The registry started out helping companies, governments and consumers compare and purchase greener PCs and monitors, but has expanded significantly over the past year, as more manufacturers develop low-impact products. The addition of TVs comes less than two months after the registry expanded to include printers, copiers and other imaging equipment.
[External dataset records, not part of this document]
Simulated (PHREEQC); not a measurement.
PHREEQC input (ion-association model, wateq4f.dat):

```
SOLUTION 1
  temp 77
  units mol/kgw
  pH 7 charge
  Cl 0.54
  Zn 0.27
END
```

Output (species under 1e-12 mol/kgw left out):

Since 2006, purchasers choosing EPEAT-registered electronics over products that don’t meet the system’s criteria have eliminated greenhouse gas emissions equivalent to 11 million U.S. vehicles’ annual impact, avoided more than 394,000 metric tons of hazardous waste and reduced solid waste by nearly 167,000 metric tons – equivalent to  nearly 86,000 U.S. households’ annual waste.

“As a long-time EPEAT partner for computer monitors, we recognize the value of this important program in educating consumers about sustainable products,” said Wayne Park, President and CEO of LG Electronics USA. “LG is proud to be among the first to meet EPEAT’s new TV criteria for listings on the definitive global registry for greener electronics.”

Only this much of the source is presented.